Surya
Surya

Reputation: 2699

Ruby on Rails as a RESTful architecture

Whenever I read about REST architecture, there is always a word about stateless operations.From my basic understanding Ruby on Rails is supposed to be of REST architecture. From my understanding stateless operations means consecutive requests are independent of each other. But in Ruby on Rails we do have session variables and cookies that sort of keeps track of some data from one request to another. Doesn't this defy stateless operations? I am confused. Can someone please clarify?

Upvotes: 1

Views: 836

Answers (2)

max
max

Reputation: 102164

Ruby on Rails follows a pragmatic real world approach - not a fundamentalist adherence to principle. REST may be stateless at its core, but creating completely stateless applications for the browser is not very desireable.

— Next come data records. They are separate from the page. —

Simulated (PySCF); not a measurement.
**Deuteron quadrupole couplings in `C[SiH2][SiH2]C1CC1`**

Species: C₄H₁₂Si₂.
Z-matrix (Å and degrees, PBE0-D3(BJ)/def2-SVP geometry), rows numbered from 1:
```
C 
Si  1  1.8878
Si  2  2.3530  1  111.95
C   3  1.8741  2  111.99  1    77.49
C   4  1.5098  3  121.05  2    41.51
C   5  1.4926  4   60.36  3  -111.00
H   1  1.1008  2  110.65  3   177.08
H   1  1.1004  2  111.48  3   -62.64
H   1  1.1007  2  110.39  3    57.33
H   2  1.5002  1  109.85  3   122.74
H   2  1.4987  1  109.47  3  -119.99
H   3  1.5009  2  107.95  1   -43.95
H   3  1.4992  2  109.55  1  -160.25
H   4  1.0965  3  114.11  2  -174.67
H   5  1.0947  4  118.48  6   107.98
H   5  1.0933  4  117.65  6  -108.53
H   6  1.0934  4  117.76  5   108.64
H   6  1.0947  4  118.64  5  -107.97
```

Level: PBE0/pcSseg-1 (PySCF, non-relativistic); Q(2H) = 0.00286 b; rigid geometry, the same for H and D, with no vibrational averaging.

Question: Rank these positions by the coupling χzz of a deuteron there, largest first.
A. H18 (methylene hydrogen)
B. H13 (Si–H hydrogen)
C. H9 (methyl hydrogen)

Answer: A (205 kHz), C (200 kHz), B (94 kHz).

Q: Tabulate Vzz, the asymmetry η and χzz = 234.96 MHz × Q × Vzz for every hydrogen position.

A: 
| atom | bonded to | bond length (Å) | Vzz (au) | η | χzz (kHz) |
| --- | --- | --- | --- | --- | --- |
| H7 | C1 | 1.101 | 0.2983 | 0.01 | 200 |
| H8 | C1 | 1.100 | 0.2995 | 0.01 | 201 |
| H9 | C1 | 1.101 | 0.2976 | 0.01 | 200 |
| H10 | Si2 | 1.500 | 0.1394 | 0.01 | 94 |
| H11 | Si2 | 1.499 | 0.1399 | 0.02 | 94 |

Rails mostly embraces the ideas of resource identifiers using HTTP verbs to signify different actions from REST in its routing conventions. How you use it build applications is up to the programmer.

# An example of Rails "RESTful" routes:

    Prefix Verb   URI Pattern                Controller#Action
    things GET    /things(.:format)          things#index
           POST   /things(.:format)          things#create
 new_thing GET    /things/new(.:format)      things#new
edit_thing GET    /things/:id/edit(.:format) things#edit
     thing GET    /things/:id(.:format)      things#show
           PATCH  /things/:id(.:format)      things#update
           PUT    /things/:id(.:format)      things#update
           DELETE /things/:id(.:format)      things#destroy

API applications that use token based authentication can be considered stateless for example since the clients credentials are passed in a HTTP header with every request.

For classical web applications that is not feasible since the browser does not provide any useful options of sending credentials with the request. You can build a completely stateless application - but not with any sort of authentication without requiring the user to sign in on every request.

What about cookies?

Cookies are indeed sent with every request - and where for a long time the only way the browser could hold state aside from passing it back and forth via URL:s.

However the way that Rails uses a cookie for session storage is more incidential than to give it a stateless nature. Decoding an encrypted cookie is simply faster than any other storage mechanism.

The whole idea of sessions is stateful in nature. You are adding a state storage aside from the request url, params and headers which is why session based authorization is considered stateful.

Upvotes: 0

Sergio Tulentsev
Sergio Tulentsev

Reputation: 230386

But in Ruby on Rails we do have session variables and cookies that sort of keeps track of some data from one request to another. Doesn't this defy stateless operations?

No, the requests remain "stateless" (with cookie-based session storage), because cookies are sent with every request (instead of being tracked on the server). Therefore, each request contains all info required for its processing, making it independent from all previous requests.